So what's the alternative?
As a product of the activist campuses of the late 1960s, I say that higher education can take action and answer the call for increased productivity!
This isn't a cry for professors to teach more courses or to blindly exploit technology.
There are other routes to increasing productivity. But we need to get out of our centuries-old mental models of education.
Here are some possibilities – off-ramps from the death spiral.
The first opportunity: Change from a sole focus on access, to embrace completion.
The basic economics of higher education is that costs of higher education vary with enrollment, but payoffs from higher education vary not with credit hours earned, but with completion of academic objectives – typically degrees or certificates.
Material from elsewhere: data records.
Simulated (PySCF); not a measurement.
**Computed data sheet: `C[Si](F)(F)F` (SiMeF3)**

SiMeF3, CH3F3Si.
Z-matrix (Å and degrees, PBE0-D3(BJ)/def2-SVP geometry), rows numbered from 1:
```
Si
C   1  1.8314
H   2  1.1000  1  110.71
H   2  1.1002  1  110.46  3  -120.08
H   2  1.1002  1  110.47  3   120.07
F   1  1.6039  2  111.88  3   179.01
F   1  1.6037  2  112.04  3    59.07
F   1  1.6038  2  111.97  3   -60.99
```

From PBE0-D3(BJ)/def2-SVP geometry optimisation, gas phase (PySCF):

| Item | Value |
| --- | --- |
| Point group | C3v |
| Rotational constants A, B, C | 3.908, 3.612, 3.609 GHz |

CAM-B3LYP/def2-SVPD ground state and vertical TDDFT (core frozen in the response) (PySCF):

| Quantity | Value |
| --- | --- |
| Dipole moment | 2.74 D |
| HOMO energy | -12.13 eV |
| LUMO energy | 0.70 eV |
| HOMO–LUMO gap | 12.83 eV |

So colleges and universities can change by embracing the importance of completion, instead of merely access.
A new objective should be to help ensure that the students our campuses admit complete their educational objectives. Let's get out of the old role of being gatekeepers – ensuring "only the very best make it through," and recognize that everyone on campus has an opportunity and responsibility to help students get out, not just in.
The challenge, though, is not becoming K-12-like, cheapening standards or cut scores in order to increase completion rates, for that will do nothing to help the economy.
A second opportunity: Change from an academic model based on Carnegie units, to the holistic development and mastery of needed knowledge, skills, and dispositions.
Tackle the question: "What education is required for our graduates to participate successfully in the 21st century economy and contribute to a free and democratic society?"
We need to change from teaching only the things I'm good at as an educator or institution, to the effective education of the whole person; from a focus on the teaching process, to a commitment to the learning outcome.
The productivity of the participants in and graduates of America's colleges and universities is measured by their contributions to the economy and society – and these contributions are a product of their competencies.
How effectively are our campuses adding value to our students: identifying and helping develop not only what their graduates know and can do, but also what they actually will do.
A third opportunity: Shifting from once-in-a-lifetime education to continuous education – what Jim Duderstadt, President Emeritus of the University of Michigan has called moving from "just-in-case" education (where we open up students' heads and pour all we can into them by the time they're 20-something, "just in case" they need it sometime in the future), to just-in-time, and just-for-you education.
Help define and then provide what it takes to be an effectively educated person so graduates can begin working and then come back for additional education, as they need it.
With the continuingly rapid increase in knowledge, our graduates will need to continue to learn more throughout their lives, not only to get a new job, but indeed, even to keep their current jobs. We will need to invent new ways they can get this general and specialized education where and when they need it.
To achieve some of these opportunities, there will be a fundamental need: To define new concepts of compensation.
Our 900-year-old model of higher education is one in which we measure learning by credit hours accumulated at the foot of the master.
To tackle the question of developing and certifying competencies, we must change old mental and business models of seat time paid for to provide remuneration of educators.
We need to address the challenge set down over a decade ago by the then-president of the National Education Association, Bob Chase, who called for a new unionism in education – to move away from his union's singular focus on job protection and salary increases – a focus shared by their brothers and sisters in the United Autoworkers Union that had nearly killed the U.S. auto industry.